The debate over Bitcoin’s role in the Czech National Bank’s (CNB) reserves continues as a senior official raised concerns about its legal status and volatility. While the bank is actively exploring new asset classes, board member Jan Kubicek has expressed skepticism about Bitcoin’s suitability for inclusion.
Skepticism Amid Asset Class Expansion
Speaking on March 18, Kubicek acknowledged that the CNB is assessing various asset classes but remains unconvinced about Bitcoin’s viability. He cited legal uncertainties and the complexities involved in accounting and auditing Bitcoin holdings as key concerns.

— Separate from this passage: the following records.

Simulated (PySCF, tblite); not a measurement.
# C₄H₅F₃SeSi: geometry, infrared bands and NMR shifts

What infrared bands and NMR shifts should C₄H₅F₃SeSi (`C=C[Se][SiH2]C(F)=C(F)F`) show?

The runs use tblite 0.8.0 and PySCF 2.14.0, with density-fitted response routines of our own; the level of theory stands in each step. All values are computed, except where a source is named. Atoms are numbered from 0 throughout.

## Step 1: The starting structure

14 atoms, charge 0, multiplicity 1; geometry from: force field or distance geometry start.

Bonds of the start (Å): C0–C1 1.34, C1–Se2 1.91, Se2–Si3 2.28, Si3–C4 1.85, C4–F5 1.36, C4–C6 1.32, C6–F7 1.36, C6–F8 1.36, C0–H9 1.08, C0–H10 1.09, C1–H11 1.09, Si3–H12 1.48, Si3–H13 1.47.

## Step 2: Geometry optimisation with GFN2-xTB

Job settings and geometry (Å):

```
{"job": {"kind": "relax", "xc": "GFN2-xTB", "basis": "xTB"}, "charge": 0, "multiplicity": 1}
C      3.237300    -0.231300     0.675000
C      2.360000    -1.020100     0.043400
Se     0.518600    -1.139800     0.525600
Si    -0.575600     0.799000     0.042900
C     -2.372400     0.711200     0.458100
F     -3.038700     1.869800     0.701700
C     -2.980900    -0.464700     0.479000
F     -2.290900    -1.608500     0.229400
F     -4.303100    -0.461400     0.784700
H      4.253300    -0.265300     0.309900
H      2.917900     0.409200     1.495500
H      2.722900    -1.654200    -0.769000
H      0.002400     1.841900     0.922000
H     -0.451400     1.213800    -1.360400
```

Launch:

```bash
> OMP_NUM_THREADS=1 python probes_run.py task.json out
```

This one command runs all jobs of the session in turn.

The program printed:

“We will assess different classes of assets. Bitcoin is just one of them. My position is rather sceptical about Bitcoin,” Kubicek stated.
Kubicek also noted that Bitcoin’s volatility presents an additional challenge. He emphasized that while past price patterns may provide some insights, institutional adoption could significantly alter Bitcoin’s market behavior in the future.
“We cannot be certain that Bitcoin’s volatility in the coming years will mirror the patterns observed over the past decade because I suspect that, if more institutional investors accept Bitcoin as an investment asset, it will start to behave differently from what we have seen so far.”
CNB’s Study on Alternative Asset Classes
The CNB is conducting a broader study on expanding its asset classes, with findings expected by October. The study includes potential investments in international corporate bonds, equity indices—such as technology stocks—and property investment funds.
The discussion around Bitcoin as a reserve asset gained traction after CNB Governor Ales Michl proposed the idea in January. His comments sparked interest within the crypto community but were met with resistance from policymakers. European Central Bank President Christine Lagarde responded to the proposal, stating that reserves must be “liquid, secure, and safe,” implying that Bitcoin may not meet these criteria.
Looking Ahead
While the CNB continues its study, skepticism from board members like Kubicek suggests that Bitcoin’s inclusion in national reserves remains uncertain. The final decision will likely depend on the bank’s assessment of risk, regulatory clarity, and Bitcoin’s evolving market dynamics.
For now, Bitcoin’s place in the Czech central bank’s portfolio remains a topic of debate rather than an imminent reality.